Not until the Census Act of 1920 was a permanent Census Office created. Ever since the Census Act of 1840 it had operated on a temporary footing, being re-established in the lead up to each decennial enumeration.
Census Clerks
The impermanent nature of the Census Office - over a period of 80 years - meant census clerks were recruited on temporary contracts. For the vast majority, their period of employment encompassed the preparation of the census and the subsequent processing and analysis of results.
A certain number of experienced staff would be seconded from the General Register Office (GRO). The whole operation generally took three or four years. For example, the Census Office for 1861, which employed 106 temporary clerks, was not wound up until 1863.
Clerks poured over the enumerators' books. By referring to original schedules they sometimes amended entries and would correct additions in columns and tables. Later, specific headings of information would be abstracted for publication in the Census Reports. To monitor their progress they would often tick of information as they went - these, plus notations can be seen on scans today.
Using occupational dictionaries they assigned occupations to a particular category; the GRO dictionary for 1881 contained between 11-12,000 occupations. These were divided into 'Classes', 'Orders' and 'sub-Orders'. Sometimes standard headings or their allied code numbers were written in or alongside the occupation column. For more information read our blog article Trades and Professions in the Census 1841-1901.

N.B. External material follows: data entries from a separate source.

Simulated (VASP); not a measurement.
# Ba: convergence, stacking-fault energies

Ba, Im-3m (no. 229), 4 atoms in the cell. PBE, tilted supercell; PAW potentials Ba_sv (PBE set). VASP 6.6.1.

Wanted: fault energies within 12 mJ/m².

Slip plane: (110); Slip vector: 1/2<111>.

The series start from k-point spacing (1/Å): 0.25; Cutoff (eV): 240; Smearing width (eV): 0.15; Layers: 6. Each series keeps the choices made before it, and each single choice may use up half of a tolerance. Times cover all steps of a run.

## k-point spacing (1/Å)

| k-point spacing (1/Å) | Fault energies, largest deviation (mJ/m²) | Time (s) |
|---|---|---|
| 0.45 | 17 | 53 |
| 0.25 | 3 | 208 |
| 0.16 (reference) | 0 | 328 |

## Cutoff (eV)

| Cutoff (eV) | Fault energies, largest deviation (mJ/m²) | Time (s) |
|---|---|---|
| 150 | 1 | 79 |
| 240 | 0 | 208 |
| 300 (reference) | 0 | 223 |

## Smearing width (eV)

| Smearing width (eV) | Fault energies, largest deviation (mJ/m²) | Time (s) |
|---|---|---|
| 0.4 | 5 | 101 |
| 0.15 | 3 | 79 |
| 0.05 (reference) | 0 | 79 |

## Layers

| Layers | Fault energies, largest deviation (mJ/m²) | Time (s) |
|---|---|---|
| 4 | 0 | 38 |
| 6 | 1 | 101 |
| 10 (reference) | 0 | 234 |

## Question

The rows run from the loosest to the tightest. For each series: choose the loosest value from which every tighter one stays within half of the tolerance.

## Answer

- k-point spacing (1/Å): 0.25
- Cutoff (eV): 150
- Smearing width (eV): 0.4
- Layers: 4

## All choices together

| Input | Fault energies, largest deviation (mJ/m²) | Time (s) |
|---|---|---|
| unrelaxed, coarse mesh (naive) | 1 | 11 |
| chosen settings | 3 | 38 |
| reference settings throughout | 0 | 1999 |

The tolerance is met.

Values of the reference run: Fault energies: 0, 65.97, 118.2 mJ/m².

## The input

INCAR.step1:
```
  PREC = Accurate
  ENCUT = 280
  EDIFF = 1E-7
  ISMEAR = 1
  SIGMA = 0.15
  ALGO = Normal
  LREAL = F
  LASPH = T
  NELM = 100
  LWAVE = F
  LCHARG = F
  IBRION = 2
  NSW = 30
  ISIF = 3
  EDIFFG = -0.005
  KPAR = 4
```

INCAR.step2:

Until the introduction of tabulation machines in 1911 (see below) all tables in the Census Reports relied on manual data processing and analysis.
In 1841 clerks were paid between five and eight shillings, according to their standard of work.
They were primarily assigned 'task-work', namely piecework. This system of payment was already established at the GRO and George Graham, the long serving Registrar General, wrote in 1870 as to why it worked over a daily wage:
'If temporary clerks and writers and boys are on day pay, they may be placed at desks; but no amount of supervision can obtain from all of them a good day's work. They know that the more work they execute in a day, the sooner their temporary employment will cease and they will be again turned adrift; therefore it is their interest to do as little work as possible.'
From 1870 the Census Office were provided with Ordnance Survey (OS) maps to aid in administration. Boundary changes since 1891 meant a new set were issued for planning of the 1901 census.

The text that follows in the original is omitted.